Introduction
In my last article, I have covered how to set up and use Hadoop on Windows. Now, this article is all about configuring a local development environment for Apache Spark on Windows OS.
Apache Spark is the most popular cluster computing technology, designed for fast and reliable computation. It provides implicit data parallelism and default fault tolerance. It integrates easily with HIVE and HDFS and provides a seamless experience of parallel data processing. You can read more about Spark at
https://spark.apache.org
.
By default, Spark SQL projects do not run on Windows OS and require us to perform some basic setup first; that’s all we are going to discuss in this article, as I didn’t find it well documented anywhere over the internet or in books.

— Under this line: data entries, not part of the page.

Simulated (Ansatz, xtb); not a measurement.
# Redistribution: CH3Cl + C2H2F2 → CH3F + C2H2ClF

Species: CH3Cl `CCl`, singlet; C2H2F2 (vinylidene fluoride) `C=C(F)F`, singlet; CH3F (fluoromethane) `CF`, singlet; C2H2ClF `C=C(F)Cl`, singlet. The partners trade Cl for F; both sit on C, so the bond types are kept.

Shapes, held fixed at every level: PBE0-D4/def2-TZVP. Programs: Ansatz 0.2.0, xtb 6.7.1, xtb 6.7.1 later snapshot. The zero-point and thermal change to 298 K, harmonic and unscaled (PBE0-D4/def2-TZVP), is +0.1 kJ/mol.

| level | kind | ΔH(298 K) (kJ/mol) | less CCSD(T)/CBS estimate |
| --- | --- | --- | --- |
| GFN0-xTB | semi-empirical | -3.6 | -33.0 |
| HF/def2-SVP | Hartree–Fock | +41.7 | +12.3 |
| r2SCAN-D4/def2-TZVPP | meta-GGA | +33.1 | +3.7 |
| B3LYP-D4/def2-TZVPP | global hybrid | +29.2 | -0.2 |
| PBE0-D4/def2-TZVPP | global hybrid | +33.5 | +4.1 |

This article can also be used for setting up a Spark development environment on Mac or Linux as well. Just make sure you'll downloading the correct OS-version from Spark's website.
You can refer to the Scala project used in this article from GitHub here:
https://github.com/gopal-tiwari/LocalSparkSql
.
What to Expect
At the end of this article, you should be able to create/run your Spark SQL projects and spark-shell on Windows OS.
I have divided this article into three parts. You can follow any of the three modes depending on your specific use-case.
You may also like:
The Complete Apache Spark Collection [Tutorials and Articles]
.
Spark Local Development Setup Modes
Single Project Access
(Single Project Single Connection)
Setup Time: 15 Minutes
Functionality: Limited
Every project will have its own metastore and warehouse.
Databases and Tables created by one project will not be accessible by other projects.
Only one Spark SQL project can run or execute at a time.
Multi Project Access
(Multi Project Single Connection)
Setup Time: 20 Minutes
Functionality: Extended
Every project will share a common metastore and warehouse.
Tables created by one project will be accessible by other projects or spark-shell.
It will provide a pseudo cluster like feel.
Only one Spark SQL project can run or execute at a time.
Full Cluster Like Access
(Multi Project Multi Connection)
Setup Time: 40 Minutes
Functionality: Full
This configuration is a bit tedious, but a one-time setup will grant you the ability to have multiple connections open for a metastore.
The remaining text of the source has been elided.